Jeter’s case for the Hall of Fame is rock solid. He was consistently one of the league’s best contact hitters with the durability of being available nearly every season. Even the biggest detractors of Jeter must admit his impact in the box gave the Yankees an advantage every game.

A five-time World Series champion and 14-time All-Star, Jeter’s career OPS+ sits at 115. In eight of his seasons, Jeter recorded an OPS+ north of 120. That means his OPS was at least 20% better than the league average. During an era where shortstops were just beginning to be known for their bats, that’s some strong consistency.

His 3,465 career hits are the sixth-most in baseball history. His career WAR of 72.4 is 12th-most among shortstops. The average WAR for shortstops currently in the Hall of Fame sits at 67.0. Among shortstops, Jeter has the sixth-most home runs (260), the eighth-most RBIs (1,311) and the fifth-most doubles (544).

Defensive issues

Jeter’s defense is likely what will keep him from being a unanimous selection. While he was an incredibly smooth defender, there were valid questions about his range. This is especially true later in his career. To the naked eye, Jeter’s defense is fine, but the metrics say otherwise (-152 DRS).

Still, this shouldn’t detract Jeter’s argument to be a first-ballot selection. It should certainly be accounted for during the voting process. However, it likely gets overshadowed due to his consistency, leadership and insane hitting ability at one of the most demanding positions in baseball.

Take defensive metrics as you will, but they are likely to play a role in the voting.

Postseason Accomplishments

As Jeter’s career gets dissected, his performance in the postseason must certainly be accounted for. While many argue there is no such thing as clutch, there is a tangible difference playing the game in the postseason.  It’s astounding to see what Jeter accomplished during his postseason career.

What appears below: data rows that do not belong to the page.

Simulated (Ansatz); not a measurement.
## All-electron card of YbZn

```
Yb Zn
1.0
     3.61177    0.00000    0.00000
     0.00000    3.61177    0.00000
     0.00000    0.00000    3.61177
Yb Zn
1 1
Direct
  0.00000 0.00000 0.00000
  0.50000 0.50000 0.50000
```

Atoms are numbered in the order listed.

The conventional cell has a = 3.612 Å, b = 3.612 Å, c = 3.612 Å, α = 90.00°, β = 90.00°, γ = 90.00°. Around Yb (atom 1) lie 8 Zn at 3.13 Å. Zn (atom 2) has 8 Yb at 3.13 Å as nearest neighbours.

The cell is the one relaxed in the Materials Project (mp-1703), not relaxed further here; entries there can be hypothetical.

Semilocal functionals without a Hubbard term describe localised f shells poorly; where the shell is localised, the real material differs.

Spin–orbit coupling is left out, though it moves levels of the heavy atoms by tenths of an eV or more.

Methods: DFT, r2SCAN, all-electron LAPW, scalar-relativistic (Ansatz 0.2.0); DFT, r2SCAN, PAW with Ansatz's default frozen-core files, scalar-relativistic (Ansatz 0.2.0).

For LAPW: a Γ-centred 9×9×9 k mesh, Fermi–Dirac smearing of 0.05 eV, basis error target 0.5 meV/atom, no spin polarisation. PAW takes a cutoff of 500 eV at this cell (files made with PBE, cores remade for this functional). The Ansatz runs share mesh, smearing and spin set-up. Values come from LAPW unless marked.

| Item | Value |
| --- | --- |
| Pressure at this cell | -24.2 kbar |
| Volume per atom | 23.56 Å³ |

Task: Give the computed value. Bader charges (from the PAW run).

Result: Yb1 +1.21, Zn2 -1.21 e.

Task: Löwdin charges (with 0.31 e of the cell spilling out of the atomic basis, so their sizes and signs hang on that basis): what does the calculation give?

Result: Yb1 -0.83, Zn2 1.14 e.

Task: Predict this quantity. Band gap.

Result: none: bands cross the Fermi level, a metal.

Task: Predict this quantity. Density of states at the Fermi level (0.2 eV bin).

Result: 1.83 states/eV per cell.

Jeter played a full season’s worth of games in the postseason (158). In those games, he slashed .308/.374/.838 with 200 hits, 20 home runs and 62 RBIs. Just as his defensive issues must be accounted for, Jeter’s penchant for coming through in October also needs to be included.


Jeter is going to headline this class all the way to a first-ballot selection. However, and as great as he was, he isn’t deserving of a unanimous selection. His career WAR (72.4) is 88th in baseball history. While he’s deserving of a first-ballot selection, a unanimous vote is strictly for the elites.

This shouldn’t take away from Jeter’s accomplishments. He’s one of the greatest shortstops to ever play the game and was an impeccable role model for an entire generation. His leadership, consistency and hitting abilities will make him a first-ballot Hall of Famer and one of the greatest Yankees to have ever played the game.


  1. 162 game average over career — 204 hits (awesome) 290 total bases (underwhelming). 5 WS rings and 12 All Star games —- because he was a Yankee, this would not have happened on any other team. Still the Yankees could not find a better SS for 20 years, pretty impressive. 3465 hits 310 career BA — HOF yes unanimous NO

  2. Jeter should be unanimous because there is no argument that he shouldn’t be voted for. The ballot logjam seems to have cleared out, so the need for strategic voting is greatly marginalized’ no one needs to skip voting for Jeter to assure Larry Walker gets his votes. Jeter is a top 10 shortstop all time, and one of the games great postseason performers. No voter who watched him play, whether believing him over or underrated, thought he was not a Hall of Famer.

    Like the “first ballot”, the refusal to elect clearly deserving players – from Cobb to Ruth to Robinson to Mays – unanimously is a bizarrely stubborn and irrational act by writers who refused to celebrate the games best players and install their own “HoF tiers” that is not mandated or suggested by the voting rules, or acknowledged by the Hall of Fame itself. Mariano deserved to be elected unanimously, but so did Junior and Maddox and Bench and scores of others. This is a bullsh*t tradition that needs to die. If not dealing with a crowded ballot, there are only three ways to vote: Yes, No, Maybe. Jeter is an obvious yes.